Build a Real-Time Visual Inspection Pipeline with NVIDIA TAO 6 and NVIDIA DeepStream 8

Building a robust visual inspection pipeline for defect detection and quality control is not easy. Manufacturers and developers often face challenges such as customizing general-purpose vision AI models for specialized domains, optimizing the model size on compute‑constrained edge devices, and deploying in real time for maximum inference throughput.

NVIDIA Metropolis is a development platform for vision AI agents and applications that helps to solve these challenges. Metropolis provides the models and tools to build visual inspection workflows spanning multiple stages, including:

Customizing vision foundation models through fine-tuning
Optimizing the models for real‑time inference
Deploying the models into production pipelines

NVIDIA Metropolis provides a unified framework and includes NVIDIA TAO 6 for training and optimizing vision AI foundation models, and NVIDIA DeepStream 8, an end-to-end streaming analytics toolkit. NVIDIA TAO 6 and NVIDIA DeepStream 8 are now available for download. Learn more about the latest feature updates in the NVIDIA TAO documentation and NVIDIA DeepStream documentation.

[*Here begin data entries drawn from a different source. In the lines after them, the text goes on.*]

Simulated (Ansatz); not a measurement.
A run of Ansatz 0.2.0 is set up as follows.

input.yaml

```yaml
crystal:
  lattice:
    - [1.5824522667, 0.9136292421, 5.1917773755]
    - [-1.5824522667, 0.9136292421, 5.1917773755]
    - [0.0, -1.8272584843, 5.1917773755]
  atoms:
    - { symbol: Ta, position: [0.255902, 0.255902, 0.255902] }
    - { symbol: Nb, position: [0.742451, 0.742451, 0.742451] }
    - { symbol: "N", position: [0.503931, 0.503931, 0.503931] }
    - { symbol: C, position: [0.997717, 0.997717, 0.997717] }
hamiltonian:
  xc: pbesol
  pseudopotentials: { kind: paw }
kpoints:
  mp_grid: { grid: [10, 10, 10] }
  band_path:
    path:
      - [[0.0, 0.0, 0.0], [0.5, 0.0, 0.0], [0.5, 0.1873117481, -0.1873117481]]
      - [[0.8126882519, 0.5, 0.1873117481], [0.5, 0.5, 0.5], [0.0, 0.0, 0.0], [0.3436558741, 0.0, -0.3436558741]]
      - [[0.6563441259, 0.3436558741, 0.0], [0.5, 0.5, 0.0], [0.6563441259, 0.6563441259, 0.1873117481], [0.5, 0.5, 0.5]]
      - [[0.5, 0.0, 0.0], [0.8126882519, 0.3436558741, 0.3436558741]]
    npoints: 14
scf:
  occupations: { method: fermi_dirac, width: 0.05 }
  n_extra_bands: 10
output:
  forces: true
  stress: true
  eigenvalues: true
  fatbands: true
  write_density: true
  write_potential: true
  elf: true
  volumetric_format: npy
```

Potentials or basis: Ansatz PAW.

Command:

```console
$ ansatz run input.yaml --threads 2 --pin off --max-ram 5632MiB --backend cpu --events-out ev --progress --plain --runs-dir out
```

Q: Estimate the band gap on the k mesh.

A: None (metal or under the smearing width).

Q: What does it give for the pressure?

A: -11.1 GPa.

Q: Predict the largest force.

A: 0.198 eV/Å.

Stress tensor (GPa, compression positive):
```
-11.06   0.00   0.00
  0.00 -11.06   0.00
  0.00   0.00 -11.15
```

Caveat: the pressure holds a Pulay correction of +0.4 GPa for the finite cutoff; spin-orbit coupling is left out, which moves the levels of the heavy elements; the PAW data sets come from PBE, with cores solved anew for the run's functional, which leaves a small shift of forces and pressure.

This post walks you through how to build an end-to-end real-time visual inspection pipeline using NVIDIA TAO and NVIDIA DeepStream. The steps include:

Performing self-supervised fine-tuning with TAO to leverage domain-specific unlabeled data.
Optimizing foundation models using TAO knowledge distillation for better throughput and efficiency.
Deploying using DeepStream Inference Builder, a low‑code tool that turns model ideas into production-ready , standalone applications or deployable microservices.

How to scale custom model development with vision foundation models using NVIDIA TAO

NVIDIA TAO supports the end-to-end workflow for training, adapting, and optimizing large vision foundation models for domain specific use cases. It’s a framework for customizing vision foundation models to achieve high accuracy and performance with fine-tuning microservices.

Flow diagram showing an overview of the end-to-end scope of NVIDIA TAO. — *Figure 1. Use NVIDIA TAO to create highly accurate, customized, and enterprise-ready AI models to power your vision AI applications*

Vision foundation models (VFMs) are large-scale neural networks trained on massively diverse datasets to capture generalized and powerful visual feature representations. This generalization makes them a flexible model backbone for a wide variety of AI perception tasks such as image classification, object detection, and semantic segmentation.

TAO provides a collection of these powerful foundation backbones and task heads to fine-tune models for your key workloads like industrial visual inspection. The two key foundation backbones in TAO 6 are C-RADIOv2 (highest out-of-the-box accuracy) and NV-DINOv2. TAO also supports third-party models, provided their vision backbone and task head architectures are compatible with TAO.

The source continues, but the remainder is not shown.